May 20, 2024
Problematic Construction Contract Clauses: Oral Modifications
This is the final blog post in a 12-part series that discusses clauses in construction contracts with the goal of providing awareness of contract terms that often cause difficulties and give rise to claims.
Previous blog posts have addressed problematic contract clauses involving differing site conditions, no damages for delay, changes, coordination, suspension of work, warranty and defects liability, variation in quantity, inspection, force majeure, flow down, and compensation and payment, weather, and escalation. This post discusses oral modifications clauses.
Generally, a written contract can be modified subsequent to its execution, and such modification can be either oral or written.1 Construction contracts, however, typically contain provisions that require any modifications to be in writing.2 A requirement that modifications must be in writing will generally be enforceable.3
Despite the general rule upholding the requirement of written modifications, certain exceptions are well recognized. Most importantly, the conduct of the parties can evidence an intent to “waive” the requirement of a writing.4 Whether or not a waiver will be found is a very fact-specific question, hinging upon the apparent intent of the parties. For example, a statement by a prime contractor that an alleged item of extra work would be “take[n] care of…down the line” was held insufficient to establish a waiver in Austin Elcon Corp. v. Arco Corp.5 However, that very same statement could give rise to a contrary result when put before a different judge, jury, or arbitration panel. Accordingly, much caution should be exercised when discussing potential extras because the outcome could ultimately hinge upon an arbitration panel, judge, or jury’s conclusion regarding the apparent intent of the parties.

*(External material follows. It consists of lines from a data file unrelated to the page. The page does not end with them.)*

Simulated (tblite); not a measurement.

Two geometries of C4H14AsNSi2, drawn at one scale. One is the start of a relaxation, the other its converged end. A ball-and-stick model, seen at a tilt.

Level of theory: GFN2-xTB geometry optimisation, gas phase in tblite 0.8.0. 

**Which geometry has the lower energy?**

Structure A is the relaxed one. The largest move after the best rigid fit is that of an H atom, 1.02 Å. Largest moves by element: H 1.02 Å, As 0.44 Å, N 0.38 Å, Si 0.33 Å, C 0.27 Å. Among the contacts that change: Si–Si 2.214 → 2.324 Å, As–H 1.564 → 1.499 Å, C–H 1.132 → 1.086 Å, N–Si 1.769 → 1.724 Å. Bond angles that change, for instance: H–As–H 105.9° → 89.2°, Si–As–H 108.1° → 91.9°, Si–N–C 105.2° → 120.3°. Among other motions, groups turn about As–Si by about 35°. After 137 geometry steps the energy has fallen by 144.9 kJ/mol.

In the Balli case, for example, the owners and the prime contractor orally requested the extra work, and the construction superintendent orally stated that the subcontractor would be paid extra. The court allowed the claim for extras, stating that “a reasonable man would believe he would be paid extra notwithstanding a writing requirement.”6 This would not appear to be much different than the statement that extra work “would be taken care of down the line,” yet the result was drastically different than in the Arco case.
Another situation where additional compensation may be recovered, even in the absence of a written agreement, is where the work is entirely outside the scope of the written contract.7 In Husar Industries, Inc. v. A. L. Huber & Son, Inc., the work in question was expressly excepted from the written contract. In other cases, however, an assessment of whether the work in question is outside the scope of the original contract may be necessary to determine whether it is truly an extra.
In Board of Regents of the University of Texas v. U.S. & G. Construction Company,8 the contractor was forced to construct the project as it was being designed because the original design was not adequate. The contract required change orders to be in writing. The contractor received numerous oral directives by the owner to modify the work. Under these circumstances, the court determined that the written change order procedure for the project was inadequate. The owner had breached the agreement by failing to give adequate plans, and it could not hold the contractor to the written change order procedure.
Oral statements can also wind up as part of a contract even where the writing states that it contains the entire agreement of the parties. This may happen as the result of fraud or misrepresentation allegations, or by means of consumer legislation such as Texas’ Deceptive Trade Practices Act.9
While the examples above resulted in oral modification being upheld, contractors should not rely on these examples. It is always best practice to follow up with a written change order request to the owner, or from the subcontractor to the general contractor, when an apparent oral modification occurs.
1 Schwartz v. NMS Industries, Inc., 517 F.2d 925 (5th Cir. 1975) cert. denied, 423 U.S. 1054.
2 See, e.g., AIA Document A201, General Conditions of the Contract for Construction, Subparagraph 1.1.1.
3 Chambless v. J. J. Fritch, General Contractor, Inc., 336 S.W.2d 200 (Tex Civ. App.—Dallas 1960, writ ref’d n.r.e.).
4 Texas Construction Associates, Inc. v. Balli, 558 S.W.2d 513 (Tex Civ. App.—Corpus Christi 1977, no writ).
5 Austin Elcon Corp. v. Arco Corp., 590 F.Supp. 507 (N.D. Tex. 1984).
6 Balli, 558 S.W.2d at 522.
7 Husar Industries, Inc. v. A. L. Huber & Son, Inc., 674 S.W.2d 565 (Mo. App. 1984).
8 Board of Regents of the University of Texas v. U.S. & G. Construction Company, 529 S.W.2d 90 (Ct. App. Austin 1975, writ ref’d n.r.e.).
9 Weitzel v. Barnes, 691 S.W.2d 598 (Tex 1985).